Contributor
Rarely venturing from the aisles of their local independent during daylight hours and generally intimidated by chat beyond catalogue numbers and categorisation preferences the vinyl junkie is a creature shrouded in mystery. But with even discount supermarkets getting in on the vinyl revival, we thought we'd put on our Louis Theroux hats, track one down and get them to spill the beans on the habits that dictate their lives.
Glenn Hickling is one such obsessive, and he agreed to detail 25 unique habits of the vinyl junkie.
1. Growing up saving your lunch money as well as sneaking other school kids back to your house to sell them food from your mum’s cupboards - then spending the proceeds on sweet, sweet house music.
2. Buying a jumbo roll of sticky labels specifically to prevent prying eyes clocking the artist and title of your secret weapons. Then sticking about fifteen of them on the middle of each record until you’ve built a solid opaque barrier and scrawling FUCK OFF on it in thick black marker. Scratch off the catalogue number in the run-out groove with a needle, just in case.
3. Buying "one for the box" and "one for best".
4. Having an overwhelming sense of familiarity with the story of Paul Oakenfold getting his tunes wet and drying them individually with a hairdryer on a gentle blow.
5. Going on a crate-digging expedition wearing skateboard-style geriatric ‘gardener’s knee’ kneeling pads, because you want optimum comfort for eight hours of crawling round the floor in a record shop.
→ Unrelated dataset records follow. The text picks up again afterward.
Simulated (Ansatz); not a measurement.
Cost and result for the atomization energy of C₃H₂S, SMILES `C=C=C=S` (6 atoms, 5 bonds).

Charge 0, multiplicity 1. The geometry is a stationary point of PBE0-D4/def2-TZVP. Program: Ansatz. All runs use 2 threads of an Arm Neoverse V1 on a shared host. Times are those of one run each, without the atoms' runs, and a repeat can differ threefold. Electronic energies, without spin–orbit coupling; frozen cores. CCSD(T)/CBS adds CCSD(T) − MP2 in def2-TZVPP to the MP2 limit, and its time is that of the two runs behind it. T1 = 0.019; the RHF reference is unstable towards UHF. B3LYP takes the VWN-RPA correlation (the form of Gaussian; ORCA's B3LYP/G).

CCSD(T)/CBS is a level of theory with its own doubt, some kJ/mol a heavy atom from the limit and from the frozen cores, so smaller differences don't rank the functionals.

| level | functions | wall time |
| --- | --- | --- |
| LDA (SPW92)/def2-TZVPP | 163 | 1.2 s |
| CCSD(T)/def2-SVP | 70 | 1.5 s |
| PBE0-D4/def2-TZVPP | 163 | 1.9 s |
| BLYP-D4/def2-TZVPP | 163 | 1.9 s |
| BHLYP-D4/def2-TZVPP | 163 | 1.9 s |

6. Assessing at a glance whether a second hand record is a ‘mint minus’ or a ‘V Good ++’ on the official Pinkerton scale of wear and tear.
7. Knowing that on Pinkerton, ‘Good Condition’ means ‘Totally Wrecked’ - it won’t jump, but it’ll look like two funky pigeons have been having a dance-off on it.
8. Losing hours to whosampled.com, in slack-jawed awe at the creative fruits of crate-digging hip-hop - then losing hours more pricing up 200 rare funk tracks on Discogs.
9. Staying up all night at a club - then going straight down a car boot sale at 6am, praying it’s your lucky day and somebody is selling all their old 7 inches for 50p each.
10. Owning a gargantuan bottle of isopropanol ‘rubbing alcohol’ because you hate fingerprints on your wax - and finding it has other uses, like cleaning stubborn club sludge off your best dancing boots.
11. Being totally unable to walk past a charity shop.
12. Making friends with the old dears in said charity shop, so they can keep an eye out for your vinyl wishlist.
13. Coaching the old dears in the charity shop to know a repress from an original.
14. Paying ten times more for a faded and worn out version of something you already own - because you were never really happy with having the repress, and you can’t hide from yourself.
15. Buying a track not because you want the music, but because you want to collect every different version of the picture sleeve that was ever released in every territory across the world.
16. Never having to worry about losing your seat at a party, coz your chair is your record box - and no-one else is allowed to sit on it.
17. Getting a job in a record shop, primarily to get cheap records, then buying so many that you net literally nothing.
18. Dreaming about spending all night putting 12”s back in alphabetical / genre / BPM order, but every time you think you’re done a new pile appears.
19. Dreaming that a spinning record is going right down to the final groove as you frantically hunt through your box for something to play…
20. Dreaming that Pete Tong is throwing tune after tune out of your box, and denouncing all your best beats as "non- essential".
21. Hunting for a tune for months, before finally slipping it onto the decks and finding out it really wasn't worth all the stress.
22. Trying to chat up girls by bragging about your latest conquest - a Frankie Knuckles "Tears" original you found in a little backwater record shop for £20.
23. Knowing the Strictly Rhythm catalogue by rote, finding it easier to recite than your 12 times table.
24. Fact-correcting someone who refers to a ‘double A side’ as the ‘B side.’
25. Knowing that the only way to open a shrink wrapped import is by vigorously rubbing the opening edge on your jeans.